Miami Marlins player Bonifacio brightens boys’ home
FOR IMMEDIATE RELEASE
Miami Marlins Player Emilio Bonifacio with a resident of the Hogar Escuela Santo Domingo Savio home.
COCONUT CREEK, Fla. (Dec. 27, 2011) — Orphans at the Hogar Escuela Santo Domingo Savio in the Dominican Republic received an early Christmas gift when Miami Marlins player Emilio Bonifacio surprised them on Dec. 14. The 120 boys at the orphanage sponsored by Food For The Poor enjoyed a meal with the baseball star and hometown hero, who later gave each of them T-shirts with the team’s new logo.
“It was an honor to be there at the orphanage and spend time with the kids. I take pride in helping them any which way I can,” Bonifacio said. “Growing up close to that orphanage, I’m proud to have the opportunity to give back to the community I call home.”
The home participates in Food For The Poor’s Angels of Hope child sponsorship program and receives donated items from the international relief and development ministry. The charity recently completed a water project for the home and renovated the kitchen.
Bonifacio signs autographs for the boys.
The boys who live at the home did not know about Bonifacio’s visit and the lunchroom erupted in cheers when he walked through the doors. One of the boys jumped up and ran to him to give him a big hug.
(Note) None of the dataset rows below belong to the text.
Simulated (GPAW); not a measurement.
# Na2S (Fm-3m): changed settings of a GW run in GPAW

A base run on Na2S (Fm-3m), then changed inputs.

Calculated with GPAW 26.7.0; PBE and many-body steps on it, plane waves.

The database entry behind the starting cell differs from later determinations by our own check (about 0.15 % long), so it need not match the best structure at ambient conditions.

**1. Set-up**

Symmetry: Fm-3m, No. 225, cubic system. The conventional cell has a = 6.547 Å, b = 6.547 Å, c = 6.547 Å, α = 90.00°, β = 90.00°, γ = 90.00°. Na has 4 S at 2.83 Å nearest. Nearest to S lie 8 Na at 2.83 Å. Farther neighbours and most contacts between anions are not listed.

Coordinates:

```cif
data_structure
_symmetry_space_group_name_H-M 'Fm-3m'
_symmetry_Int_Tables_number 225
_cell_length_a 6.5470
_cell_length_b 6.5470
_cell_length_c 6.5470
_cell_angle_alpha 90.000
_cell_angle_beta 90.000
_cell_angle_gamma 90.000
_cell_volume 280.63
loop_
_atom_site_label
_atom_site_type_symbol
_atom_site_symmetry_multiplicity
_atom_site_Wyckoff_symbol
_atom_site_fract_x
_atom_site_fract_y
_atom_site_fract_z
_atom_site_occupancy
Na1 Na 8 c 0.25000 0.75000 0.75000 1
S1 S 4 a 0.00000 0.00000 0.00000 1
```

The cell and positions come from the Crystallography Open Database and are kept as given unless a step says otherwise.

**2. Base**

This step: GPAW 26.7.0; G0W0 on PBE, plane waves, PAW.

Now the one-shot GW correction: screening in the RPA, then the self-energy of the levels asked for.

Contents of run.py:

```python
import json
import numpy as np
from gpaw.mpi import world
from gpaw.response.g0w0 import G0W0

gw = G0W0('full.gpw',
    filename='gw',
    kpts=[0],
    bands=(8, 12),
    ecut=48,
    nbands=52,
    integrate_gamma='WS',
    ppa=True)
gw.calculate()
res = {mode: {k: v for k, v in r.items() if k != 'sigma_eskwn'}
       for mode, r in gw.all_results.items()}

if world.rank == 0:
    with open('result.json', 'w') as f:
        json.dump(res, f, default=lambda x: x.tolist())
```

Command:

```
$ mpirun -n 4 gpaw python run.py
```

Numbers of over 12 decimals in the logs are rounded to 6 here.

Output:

Many of the boys were wearing orange bands with Bible verses they had received as merit awards. “One of the boys went up to give him one, and before you know it, he had 10 of them on one arm,” said Edward Young, Food For The Poor Country Manager for the D.R. “They even matched the color of the orange in the new uniforms. They wanted to give him something, too.”
Bonifacio distributed T-shirts with the new Miami Marlins logo, and was surprised with an extemporaneous thank you from an 11-year-old who was moved to show his appreciation.
Boys come to the home for a variety of reasons. Some are orphaned; while many have families who are not able to adequately care for them by providing for their basic needs or an education. In some cases, the boys have suffered abuse or mistreatment before finding care and comfort in the home.
Bonifacio, who was born in the D.R., said it was an "honor to be at the orphanage and spend time with the kids."
“Having Emilio Bonifacio surprise the boys with a visit is a wonderful gift for these young men,” said Angel Aloma, Executive Director of Food For The Poor. “Through his presence, they know that someone cares enough to spend precious time with them. It’s a reminder that they are loved, that they have a future, and that they can dream. We are so grateful to him.”
In December 2010, Bonifacio joined Food For The Poor in a distribution of more than 2,000 mitts, bats, balls, helmets, catcher’s gear, cleats and uniforms to D.R. baseball leagues for orphans. A similar event is planned for late January 2012.
Food For The Poor and the Miami Marlins also have worked together to raise awareness of the need in Haiti, and representatives of the two groups traveled together in May to celebrate the opening of a village in Malfety. Donations to the Homes for Haiti campaign led to the construction of Inspiration Village, which consists of 41 two-room houses with personal sanitation units. The community has a water well, a solar powered water purification unit, and a community center to offer the opportunity for further education, including vocational skills and training in agriculture and animal husbandry. These services will help the farmers achieve better results, and enable them to support their families and make the community sustainable.
Food For The Poor sponsors the home, which serves 120 boys.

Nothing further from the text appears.